Children are naturally inventive so I am absolutely sure they will have no problem adapting and will come up with brilliant ideas for games (much better than mine!). But it might help them get started if you set them up with a few ideas. So, here are 16 ideas for socially distanced games to get them playing safely.
Whether you are meeting up with family in your garden, doing play dates in the park or even hosting a socially distanced birthday party, there are some great games that children can enjoy and still stay at least 1 or 2 metres apart. You’ll probably remember most of them from your own childhood! And this list is also a great starting point for children who are heading back to school and wondering what they can do in the playground. All these games can be played without the need to pass any objects between each other. And almost all of them are screen-free – which is a great rebalancer after the digital overdose in lockdown. Enjoy!
Socially distanced games for pairs or small groups
If you are venturing out to the park or to a friend’s garden for play dates, these games are perfect for small groups or pairs.
- Try to make me laugh! One child has to try not to laugh while the others say/do things to try and make them laugh. Simples!
- Copycat: Children love this. One child leads and the others have to copy what that child is doing.
- Hopscotch: Because this is a one-at-a-time game, it’s easy to stay apart. Use chalk to draw your own.
- Yes/No game: One child has to answer questions without ever saying Yes or No. Not as easy as it sounds!
- Rock/paper/scissors: If you have more than two children in the group, you can play this as an elimination game.
Outdoor play & bigger groups
Some of these involve a lot of running around so really need a big green space. Others are played sitting still so you could play them in a garden.
- Who said that? Sit your group in a socially distanced circle, with one participant in the middle. The person in the middle closes their eyes. Then someone in the circle says their name and they have to guess who said it. Great for funny voices!
- Wink Murder: While you are all in a circle, try this. One participant is secretly designated as the murderer and has to wink at others in order to eliminate them from the game. But without being seen. If you think you know who the murderer is, you can accuse them. But if you’re wrong, you’re out!
- Water pistols: Hot summer day? A water pistol fight naturally keeps people apart and it’s also really good fun.
- Running races: Don’t go for the simple version. Do races running sideways or backwards or hopping or using two hands and one foot… get creative!
- Hide & Seek: An old classic that quickly spreads out a group of kids.
Best with an adult
There are lots of traditional party games that can easily be played even 2 metres apart. These ones work best when led by an adult.

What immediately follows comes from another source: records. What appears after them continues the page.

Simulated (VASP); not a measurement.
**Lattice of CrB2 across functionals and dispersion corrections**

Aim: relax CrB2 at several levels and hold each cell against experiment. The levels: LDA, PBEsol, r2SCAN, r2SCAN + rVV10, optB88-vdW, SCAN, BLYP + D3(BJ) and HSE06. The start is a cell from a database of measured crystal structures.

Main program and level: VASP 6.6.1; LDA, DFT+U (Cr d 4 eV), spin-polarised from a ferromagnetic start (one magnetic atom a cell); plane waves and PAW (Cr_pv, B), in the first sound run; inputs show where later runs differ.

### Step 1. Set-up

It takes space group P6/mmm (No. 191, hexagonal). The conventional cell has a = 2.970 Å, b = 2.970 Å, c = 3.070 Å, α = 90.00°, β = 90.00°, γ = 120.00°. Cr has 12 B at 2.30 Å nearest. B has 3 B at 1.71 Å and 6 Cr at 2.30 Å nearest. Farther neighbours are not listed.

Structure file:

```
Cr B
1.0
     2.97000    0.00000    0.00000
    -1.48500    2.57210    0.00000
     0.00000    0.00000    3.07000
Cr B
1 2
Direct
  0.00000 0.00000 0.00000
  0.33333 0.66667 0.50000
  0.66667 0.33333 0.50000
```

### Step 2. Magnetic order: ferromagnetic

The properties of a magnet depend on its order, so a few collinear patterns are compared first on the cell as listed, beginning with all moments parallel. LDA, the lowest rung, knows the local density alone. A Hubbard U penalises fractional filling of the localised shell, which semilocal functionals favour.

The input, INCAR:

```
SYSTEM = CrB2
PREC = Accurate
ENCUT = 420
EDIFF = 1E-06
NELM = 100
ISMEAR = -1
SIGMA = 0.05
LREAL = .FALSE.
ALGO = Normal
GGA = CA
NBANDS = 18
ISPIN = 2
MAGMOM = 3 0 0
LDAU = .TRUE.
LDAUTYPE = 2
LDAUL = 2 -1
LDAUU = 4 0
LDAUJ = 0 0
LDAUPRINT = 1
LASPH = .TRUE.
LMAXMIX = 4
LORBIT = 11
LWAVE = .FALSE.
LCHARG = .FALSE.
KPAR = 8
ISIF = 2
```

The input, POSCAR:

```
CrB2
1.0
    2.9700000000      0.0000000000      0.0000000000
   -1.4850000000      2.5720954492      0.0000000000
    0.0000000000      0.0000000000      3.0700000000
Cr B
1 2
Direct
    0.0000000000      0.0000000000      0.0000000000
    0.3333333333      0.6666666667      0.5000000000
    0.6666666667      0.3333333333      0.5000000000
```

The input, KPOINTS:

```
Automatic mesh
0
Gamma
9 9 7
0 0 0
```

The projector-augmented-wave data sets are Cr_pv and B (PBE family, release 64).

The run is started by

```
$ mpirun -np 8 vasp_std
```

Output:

- Simon Says: I love trying to catch out the kids with this one. Lulling them into a concentration lapse with “Simon says stand on one leg…. Simon says hop. Simon says put your hand on your head.” And then catching them out with a sneaky “Now hop again!”
- Musical statues: The luxury of smartphones means you don’t even have to prepare this in advance. Put on a jiggy tune to get them dancing and then stop the music and see who can’t stay still!
- What’s the time, Mr Wolf? This needs an adult to be the wolf to make sure it stays socially distanced – you mustn’t catch them, remember! Best outdoors or in a big garden.
Socially distanced games for two families
There is no reason why adults can’t get in on the play action too. If you have another family over for a BBQ, for example, these games can be played in household teams.
- Charades: It takes a little creativity to avoid passing paper between each other, but smartphones are quite helpful for this. Pick a theme (TV programmes, Bond films, Christmas dinner etc) and mime away.
- Word games: You could play Animal Alphabet (working through the alphabet naming animals that start with that letter) or a memory game like “I’m going to the shops to buy…” (where each person adds an extra item to the list and has to remember all the items already added).
- Parallel board games: Both families will need to have their own set of the same game. You can replicate the play on each board or play something like ‘Articulate’ or ‘Pictionary’ as a whole group but with each team using their own equipment. I am told that Twister works really well this way!